Firstly, the transaction's timestamp is compared with the timestamp of the oldest valid transaction in the ATR list, i.e., the timestamp of the entry pointed by the tail pointer (Line 2). CSMV can check immediately if the ATR list has all the transactions that have been committed since the start of the validating transaction. If the timestamp is indeed smaller than the oldest timestamp stored in the record, then the transaction can never be sure if there were any previous transactions that could have eventually conflicted with it but were since then overwritten. To ensure consistency, the transaction has to abort spuriously (Line 4).

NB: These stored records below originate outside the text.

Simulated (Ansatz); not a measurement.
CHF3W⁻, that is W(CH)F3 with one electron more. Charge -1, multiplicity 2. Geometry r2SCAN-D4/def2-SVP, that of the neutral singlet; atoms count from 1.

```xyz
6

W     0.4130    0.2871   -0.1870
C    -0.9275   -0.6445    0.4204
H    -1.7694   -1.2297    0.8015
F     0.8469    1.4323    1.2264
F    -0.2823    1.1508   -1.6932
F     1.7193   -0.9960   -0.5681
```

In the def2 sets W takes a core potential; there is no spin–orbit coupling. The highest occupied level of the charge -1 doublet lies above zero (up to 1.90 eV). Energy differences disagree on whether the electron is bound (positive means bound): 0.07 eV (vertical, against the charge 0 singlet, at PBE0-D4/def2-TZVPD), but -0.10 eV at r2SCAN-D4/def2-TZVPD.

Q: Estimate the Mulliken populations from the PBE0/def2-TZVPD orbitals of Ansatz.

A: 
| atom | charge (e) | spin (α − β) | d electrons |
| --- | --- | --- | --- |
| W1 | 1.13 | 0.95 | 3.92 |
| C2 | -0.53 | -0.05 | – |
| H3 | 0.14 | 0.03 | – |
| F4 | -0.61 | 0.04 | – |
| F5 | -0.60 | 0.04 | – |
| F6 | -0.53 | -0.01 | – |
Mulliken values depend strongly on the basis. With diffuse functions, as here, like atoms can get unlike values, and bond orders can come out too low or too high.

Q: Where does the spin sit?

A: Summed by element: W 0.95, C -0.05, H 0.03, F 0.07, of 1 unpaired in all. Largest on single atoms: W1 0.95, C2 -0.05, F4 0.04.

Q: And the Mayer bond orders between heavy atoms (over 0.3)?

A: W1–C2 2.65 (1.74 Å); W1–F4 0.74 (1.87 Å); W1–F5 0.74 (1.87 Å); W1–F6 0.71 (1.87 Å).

Do note that even if a transaction is aborted, the thread does not exit validation right away. Instead the thread will stick around to help other threads from the warp validate their transactions. When it comes the time for this aborted transaction to begin validation, the warp simply skips it (Line 9).

After this initial check, the actual collaborative validation process can begin. All the threads in the worker warp validate the same transaction against different positions of the ATR, i.e. all the threads are accessing the same read set, which is stored in global memory (Line 17), and comparing it to different write sets of the ATR (Line 16). If there is an intersection between these two sets, then a conflict occurred and the transaction has to abort (Line 19).

The worker warp starts validating backwards from the most recently added transaction (i.e., from the read pointer), with each thread targeting a different entry in the ATR (Line 14) and with a stride the size

of the warp (Line 22), until it can find a transaction whose committing timestamp is equal to the starting timestamp of the validating thread, called the anchor entry.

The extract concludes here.